Story at a glance
- As some states move to restrict the titles available in school and public libraries, the American Library Association reports a record number of attempts to ban books documented last year.
- The library org found more than 2,000 unique titles targeted for censorship last year.
- Ninety percent of the books challenged last year were part of attempts to censor multiple titles, according to the ALA.
Last year saw a record 1,269 attempts to ban or restrict library books and resources, according to the nonprofit American Library Association (ALA).
The 1,269 attempts in 2022 is nearly double the 729 recorded in 2021, and the highest number of attempted book bans documented by the ALA’s Office for Intellectual Freedom (OIF) in its two decades of cataloging the challenges.

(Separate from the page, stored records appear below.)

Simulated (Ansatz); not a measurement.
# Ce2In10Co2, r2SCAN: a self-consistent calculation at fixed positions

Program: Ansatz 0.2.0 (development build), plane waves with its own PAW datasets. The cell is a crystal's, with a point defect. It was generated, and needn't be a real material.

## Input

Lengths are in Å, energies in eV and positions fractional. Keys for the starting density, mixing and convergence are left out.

A record 2,571 unique book titles were targeted for censorship in 2022, according to the ALA, up from 1,858 targeted the year prior. The challenge efforts were directed at materials in both school or classroom libraries and in public libraries.
Education Secretary Miguel Cardona last week stressed the Biden administration’s opposition to book bans with an op-ed in Florida’s The Tampa Bay Times as the state makes headlines over book banning and curriculum changes. Last year, Florida Gov. Ron DeSantis (R) signed legislation requiring school libraries in the state to seek community input on the materials made available to children.
Bills facilitating the restriction of books have been proposed or passed in a number of states, including Arizona, Iowa, Texas, Missouri and Oklahoma, according to the Associated Press.
After 92 books were pulled from school shelves in Florida’s Martin County School District earlier this month, author Jodi Picoult called out Moms for Liberty, a right-wing parental-rights advocacy nonprofit that has supported laws that limit teachers’ authority over what is accessible in schools.
“A book challenge is a demand to remove a book from a library’s collection so that no one else can read it. Overwhelmingly, we’re seeing these challenges come from organized censorship groups that target local library board meetings to demand removal of a long list of books they share on social media,” said Deborah Caldwell-Stone, director of the library organization’s OIF, in a release.
“Each attempt to ban a book by one of these groups represents a direct attack on every person’s constitutionally protected right to freely choose what books to read and what ideas to explore. The choice of what to read must be left to the reader or, in the case of children, to parents. That choice does not belong to self-appointed book police,” Caldwell-Stone said.
The ALA in its new report noted that all but 10 percent of the books challenged last year were part of attempts to censor multiple titles. Forty percent of books were targeted as part of attempts to censor 100 or more books at once.
“The prevalent use of lists of books compiled by organized censorship groups contributed significantly to the skyrocketing number of challenges and the frequency with which each title was challenged… Prior to 2021, the vast majority of challenges to library resources only sought to remove or restrict access to a single book,” the ALA wrote in its report.